[<prev] [next>] [<thread-prev] [thread-next>] [day] [month] [year] [list]
Message-ID: <a57jjrtddjc4wjbrrjpyhfdx475zwpuetmkibeorboo7csc7aw@foqsmf5ipr73>
Date: Wed, 18 Jun 2025 15:37:20 -0700
From: Shakeel Butt <shakeel.butt@...ux.dev>
To: Zhongkun He <hezhongkun.hzk@...edance.com>
Cc: akpm@...ux-foundation.org, tytso@....edu, jack@...e.com,
hannes@...xchg.org, mhocko@...nel.org, muchun.song@...ux.dev,
linux-ext4@...r.kernel.org, linux-kernel@...r.kernel.org, linux-mm@...ck.org,
cgroups@...r.kernel.org
Subject: Re: [PATCH 0/2] Postpone memcg reclaim to return-to-user path
Hi Zhongkun,
Thanks for a very detailed and awesome description of the problem. This
is a real issue and we at Meta face similar scenarios as well. However I
would not go for PF_MEMALLOC_ACFORCE approach as it is easy to abuse and
is very manual and requires detecting the code which can cause such
scenarios and then case-by-case opting them in. I would prefer a dynamic
or automated approach where the kernel detects such an issue is
happening and recover from it. Though a case can be made where we avoid
such scenarios from happening but that might not be possible everytime.

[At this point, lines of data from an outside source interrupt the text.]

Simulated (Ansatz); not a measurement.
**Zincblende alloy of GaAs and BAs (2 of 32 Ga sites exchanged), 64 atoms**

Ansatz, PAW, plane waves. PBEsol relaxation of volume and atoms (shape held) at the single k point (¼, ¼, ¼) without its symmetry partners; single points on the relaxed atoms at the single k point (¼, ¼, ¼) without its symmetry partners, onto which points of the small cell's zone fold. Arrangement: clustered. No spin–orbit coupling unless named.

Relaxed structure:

Also this is very memcg specific, I can clearly see the same scenario
can happen for global reclaim as well.
I have a couple of questions below:
On Wed, Jun 18, 2025 at 07:39:56PM +0800, Zhongkun He wrote:
> # Introduction
>
> This patchset aims to introduce an approach to ensure that memory
> allocations are forced to be accounted to the memory cgroup, even if
> they exceed the cgroup's maximum limit. In such cases, the reclaim
> process is postponed until the task returns to the user.
This breaks memory.max semantics. Any reason memory.high is not used
here. Basically instead of memory.max, use memory.high as job limit. I
would like to know how memory.high is lacking for your use-case. Maybe
we can fix that or introduce a new form of limit. However this is memcg
specific and will not resolve the global reclaim case.
> This is
> beneficial for users who perform over-max reclaim while holding multiple
> locks or other resources (especially resources related to file system
> writeback). If a task needs any of these resources, it would otherwise
> have to wait until the other task completes reclaim and releases the
> resources. Postponing reclaim to the return-to-user path helps avoid this issue.
>
> # Background
>
> We have been encountering an hungtask issue for a long time. Specifically,
> when a task holds the jbd2 handler
Can you explain a bit more about jbd2 handler? Is it some global shared
lock or a workqueue which can only run single thread at a time.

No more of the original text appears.